As an ambitious freshman at Yale, I awaited April with glee, hoping that I, too, would one day get initiated into Skull and Bones, Scroll and Key, Dumb and Dumber, and Macaroni and Cheese. Then, after five minutes of fantasizing, my rationality returned. And it was then and there that I decided to form my own society — just as dozens of disappointed secret society rejects have done in years past. And so I am officially announcing the creation of Screen and Bed, wherein on Thursday nights I will watch Must-See TV on my double bed with tv and on Sunday nights I will sleep.

According to my sources — a top-secret ad right in the pages of this very newspaper — a number of societies began informing people that they would be tapped Thursday. I personally assume that by this time next year, said taps will be shuffling over to High Street where, instead of watching the season finale of Matt LeBlanc’s new show, they will suffer through some faceless entity’s description of her revolting sex life in gory detail.

I know what you’re thinking. I can poke all the fun I want, but secretly most of us agreed with Josh Bendor ’05 when he said that though secret societies are “ridiculous,” it is nevertheless true that “anything that’s selective is therefore exciting if you’re chosen … I wouldn’t call it hypocritical; it’s just two sides of human desire.” (“Pressure mounts as secret society tap night comes knocking,” 4/2). Bendor is absolutely right. The majority of us not planning to enter business or high-stakes government pride ourselves on our egalitarian sides. Many of us keep up the facade for three long years — until the envelope gets taped to our door or we find ourselves standing in the Morse courtyard in a bra and underpants. But should we really betray our egalitarian leanings to engage in long boring nights of listening to other people’s life stories (“And my second grade teacher’s name was Mrs. Wilson”)?

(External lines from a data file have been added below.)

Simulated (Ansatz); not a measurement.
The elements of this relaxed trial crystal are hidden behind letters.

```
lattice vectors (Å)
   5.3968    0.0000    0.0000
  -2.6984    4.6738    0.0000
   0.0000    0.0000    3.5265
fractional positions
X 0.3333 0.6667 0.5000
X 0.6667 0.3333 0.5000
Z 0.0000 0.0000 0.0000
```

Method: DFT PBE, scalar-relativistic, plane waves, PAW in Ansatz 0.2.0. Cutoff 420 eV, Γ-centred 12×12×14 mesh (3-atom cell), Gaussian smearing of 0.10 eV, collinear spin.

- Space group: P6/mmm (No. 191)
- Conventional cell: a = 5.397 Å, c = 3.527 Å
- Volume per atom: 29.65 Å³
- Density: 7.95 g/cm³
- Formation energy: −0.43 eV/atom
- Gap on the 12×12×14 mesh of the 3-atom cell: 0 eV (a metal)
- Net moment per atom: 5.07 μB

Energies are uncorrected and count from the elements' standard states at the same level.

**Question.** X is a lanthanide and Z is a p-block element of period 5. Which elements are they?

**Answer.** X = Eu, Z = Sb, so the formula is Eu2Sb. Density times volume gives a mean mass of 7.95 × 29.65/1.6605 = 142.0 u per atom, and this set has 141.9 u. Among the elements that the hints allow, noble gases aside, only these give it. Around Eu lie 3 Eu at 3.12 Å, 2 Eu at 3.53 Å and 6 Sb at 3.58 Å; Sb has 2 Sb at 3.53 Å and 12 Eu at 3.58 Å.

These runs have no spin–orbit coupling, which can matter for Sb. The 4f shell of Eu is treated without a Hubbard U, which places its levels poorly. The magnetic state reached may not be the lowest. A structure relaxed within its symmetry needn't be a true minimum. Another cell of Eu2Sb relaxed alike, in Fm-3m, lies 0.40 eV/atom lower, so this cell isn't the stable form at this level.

More seriously, however, I just can’t see how further segregation into elite groups will ever help us remember the values that have us idealistically creating organizations like the Student Campaign for Child Survival or 2004ward. We have all heard the conspiracy theories, but I don’t really believe that Skull and Bones is running the world; I fault it more for ever propelling someone like George W. Bush to power. (We might all consider kidnapping the 2005 initiates to ensure that such a thing never happens again.) The only true purpose of a secret society, at this point, is to prevent its members’ friends from being excluded. It would probably be more detrimental to my professional life to get excluded from a really amazing class at Yale than to get excluded from a group named after a beatified Sesame Street character — as in St. Elmo’s. A lot has been made of the exclusivity of secret societies, but ultimately it’s not really that big of a deal. It’s not as though societies exclude people from, say, proper health care, or, I don’t know, marrying someone they love. But that is precisely why the exclusivity is so preposterous. As a group, Yalies are clearly willing to endure a lot so they won’t be excluded — but to gain what, exactly?

From my extensive research on the Internet — clicking on the first ten sites that showed up in Google — it seems that most people trying to defend societies argue that people don’t take them nearly as seriously as “outsiders” think. In that case, why are they shrouded in mystery? The ethos of secret societies has helped the University foster an environment where societies are indulged by having their locations left as blank spots on Yale maps, and even organizations like St. Anthony Hall or the Elizabethan Club — both of which ostensibly have noble, intellectual purposes — become unnecessarily exclusive.

If the egalitarian argument is unappealing, what about the ultimately pathetic nature of the whole endeavor? I’m all for tradition — unless it involves pretending to know how to sing “Bright College Years” — but really. Tombs? Human bones? Cheap Grim Reaper masks? “Tap Night” (ooh, does that involve patent leather shoes?)? Sounds like an Ivy League version of “The Lord of the Flies.” The lack of common sense on an already lacking campus can be palpably felt in mid-April. Indeed, as a friend recently pointed out, it would be preposterously easy for some gangster in a cheap Halloween costume to come knocking at a random Yalie’s door on Tap Night and kidnap him. Chances are 1,000 to 1 that said Yalie would not only cooperate, but would respond to the attacker’s advances with delight.

But secretly, my main opposition to secret societies is the waste of time they represent. I don’t need anyone to choose my friends for me; I have proven myself quite capable of choosing bad friends myself, thank you very much. In any case, I’d rather spend time with my real friends than with a seemingly random people I got to know best when we stood naked together on a prominent part of campus while singing the latest pop song I don’t know. And further, not being much of a partier myself — unless you consider a Shirley Temple and my physics textbook a party — I really don’t need a group of random people to organize my social life. A night with Bob making me drinks at Richter’s — that’s right, in public! — will do just fine.

And so I suggest to the class of 2005: wouldn’t it be really funny if we all just said no?

Jessamyn Blau is a junior in Morse College. Her columns appear on alternate Fridays.